If he was always at odds with England, however, he nevertheless lived among the English with rare passion, conviction and imagination, treating life as if it were the greatest of all arts. He was determined to put into practice Walter Pater’s injunction that ‘to burn always with this hard, gemlike flame, to maintain this ecstasy, is success in life’. In The Picture of Dorian Gray, he called for a new spirituality of the senses; and like the eponymous hero of his own novel, Wilde’s object was nothing less than ‘to recreate life, and . . . save it from . . . harsh, uncomely puritanism’. Imprisoned for ‘gross indecency’ in 1895, he famously said that the company of male sex workers and blackmailers was like ‘feasting with panthers. The danger was half the excitement,’ and he emerged from prison under the pseudonym Sebastian Melmoth more determined than ever to follow his own path. It has been said that in his plays and stories Wilde dramatized the emergence of what the Situationist philosopher Guy Debord called a ‘society of the spectacle’, a world of conspicuous material consumption in which even language operates like a commodity or visual fetish. But Wilde’s greatest spectacle was himself: renowned in his own day for his sparkling conversation and wit no less than for his impeccable grooming and couture, he lived with self-conscious deliberateness and flamboyance – a living paradox, at once a creature of this world and apart from it. And if his written works stand in judgement on Victorian England, heralding the modern period that he helped bring into being, so too does Wilde’s uncompromising and novelistic life.

He succeeded in creating a cult of himself long before he published anything of note. Even as an undergraduate he developed that personal style and sartorial elegance for which he later became internationally famous. In 1882 the American celebrity photographer Napoleon Sarony paid $1,500, the same sum he paid to the actresses Sarah Bernhardt and Lillie Langtry, for exclusive American rights to Wilde’s photographic image, and it is not insignificant that one of the resulting photo-portraits was the subject of a landmark court case whereby photographs came to enjoy the same privileges as painted artworks in American law. Sarony’s photographs, timed to capitalize on Wilde’s 1882 tour of North America, are as ubiquitous in our own time as they were in Wilde’s day. With his long, flowing locks, cleanshaven face and love for soft, colourful clothing fabrics (‘Men should dress more in velvet . . . as it catches the light and shade,’ he said), Wilde represented a new kind of masculinity, and he had more in common with iconic male figures of the 1960s and 1970s – with Jim Morrison, Mick Jagger, David Bowie and The Beatles – than the heavily bewhiskered, moustached or bearded Victorian masculine ideal that peers out from so many Victorian portraits.

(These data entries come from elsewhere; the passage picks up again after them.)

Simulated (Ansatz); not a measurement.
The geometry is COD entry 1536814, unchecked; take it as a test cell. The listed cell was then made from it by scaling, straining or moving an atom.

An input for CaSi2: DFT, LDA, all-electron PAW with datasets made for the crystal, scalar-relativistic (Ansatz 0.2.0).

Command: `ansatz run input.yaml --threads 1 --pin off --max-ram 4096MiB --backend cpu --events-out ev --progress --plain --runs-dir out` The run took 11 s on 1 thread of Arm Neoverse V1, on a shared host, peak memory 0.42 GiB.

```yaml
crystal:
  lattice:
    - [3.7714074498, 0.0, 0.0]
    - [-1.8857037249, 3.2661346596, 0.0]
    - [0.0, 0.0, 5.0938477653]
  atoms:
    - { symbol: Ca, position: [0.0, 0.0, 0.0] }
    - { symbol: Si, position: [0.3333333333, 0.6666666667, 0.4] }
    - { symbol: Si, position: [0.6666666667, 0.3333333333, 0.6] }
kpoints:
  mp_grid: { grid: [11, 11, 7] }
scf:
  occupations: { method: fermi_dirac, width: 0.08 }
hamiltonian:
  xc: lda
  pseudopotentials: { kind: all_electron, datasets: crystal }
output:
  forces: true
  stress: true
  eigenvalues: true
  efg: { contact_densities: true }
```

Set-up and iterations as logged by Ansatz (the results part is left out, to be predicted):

Rumours about Wilde’s unconventional sexuality accompanied these visual representations, corroborated by homoerotic strains in Wilde’s poetry and (later) his fiction. These rumours grew to a clamour in the early 1890s when his affair with the reckless Lord Alfred Douglas became the subject of gossip, culminating in his conviction and imprisonment for gross indecency in 1895. While Wilde’s sexuality cannot be made to fit easily into the modern categories of homosexual, heterosexual and bisexual, categories which are now as much markers of personal identity as of sexual taste, Wilde was unapologetic and defiant about his love for men, and today he is rightly seen as a ground-breaking figure for modern homosexual men.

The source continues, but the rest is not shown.